Yet I wonder how this task fits into the digital world.
Here are a few examples of what I have compiled:
1) A select bibliography about digital humanities (in Evernote, which goes wherever I do, synced between internet, laptop, and phone), with special reference to medieval studies. This one probably is already hopelessly behind, out of date, etc., as there are always new materials I could add. But I do add to it, and I have found it useful, as have others.I have other lists, too, inhabiting various technological spaces, such as my internet bookmarks and other notes to myself. Much of this depicts my own fascination with the ever-growing amount of information and resources on digital medieval manuscripts, another facet of the general field of bibliographic study.
2) A select list of digital materials (again, in Evernote) I plan to incorporate into teaching medieval subjects, many related to manuscripts.
3) The resource pages on the UConn Medieval Studies Program website, the most up-to-date and comprehensive of which is the page on manuscripts.

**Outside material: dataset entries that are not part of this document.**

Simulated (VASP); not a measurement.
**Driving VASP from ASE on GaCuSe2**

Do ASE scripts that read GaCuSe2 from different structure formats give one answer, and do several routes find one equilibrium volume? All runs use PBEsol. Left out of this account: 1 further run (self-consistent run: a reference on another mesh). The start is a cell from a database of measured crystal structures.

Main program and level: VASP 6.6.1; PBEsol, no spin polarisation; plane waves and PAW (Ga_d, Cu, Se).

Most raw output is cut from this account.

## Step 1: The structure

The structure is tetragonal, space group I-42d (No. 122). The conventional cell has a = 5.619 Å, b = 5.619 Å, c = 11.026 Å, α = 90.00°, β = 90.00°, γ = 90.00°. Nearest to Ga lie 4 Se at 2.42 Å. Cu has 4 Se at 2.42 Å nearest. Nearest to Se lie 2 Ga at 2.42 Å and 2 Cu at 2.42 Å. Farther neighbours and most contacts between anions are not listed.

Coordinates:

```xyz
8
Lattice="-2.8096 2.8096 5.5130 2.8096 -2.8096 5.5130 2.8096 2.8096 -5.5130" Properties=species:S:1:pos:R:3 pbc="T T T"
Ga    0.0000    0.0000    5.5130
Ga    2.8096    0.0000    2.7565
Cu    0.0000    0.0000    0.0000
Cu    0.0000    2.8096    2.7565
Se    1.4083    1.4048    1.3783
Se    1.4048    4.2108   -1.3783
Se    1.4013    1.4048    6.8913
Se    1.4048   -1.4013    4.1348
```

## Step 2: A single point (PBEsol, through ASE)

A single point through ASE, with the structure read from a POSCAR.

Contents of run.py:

In any case, reflecting on my compulsion to create these lists of reference data, I began to wonder about the role of enumerative bibliography in the digital age. This likely reflects my own (traditionalist) training and tendencies. It is also no secret that I am a big fan of traditionally-oriented bibliographic projects in my own field--such as the collaborative sister projects of Fontes Anglo-Saxonici and Sources of Anglo-Saxon Literary Culture (both of which I just quickly accessed in my long list of web bookmarks). I've even worked on entries for the latter. But I am also sure that there needs to be more to such bibliography beyond collecting references.
So is there room for bibliography in the digital age? I am sure there is. In reconceptualizing the idea of bibliography, D. F. McKenzie argues for defining the field as "the discipline that studies texts as recorded forms, and the processes of their transmission, including their production and reception" (see his discussion here, p. 12). In expanding to the digital, there is much room for this task, especially if we further expand the notion of "texts" to "media." Indeed, I would argue that, in the world of digital media, there is much room not only for production of further media and tools (much of the focus of digital humanities in funded projects) but also for bibliography, in whatever new forms the task may take. Perhaps the next, bigger, question is how bibliography will adapt to address new media in fresh ways.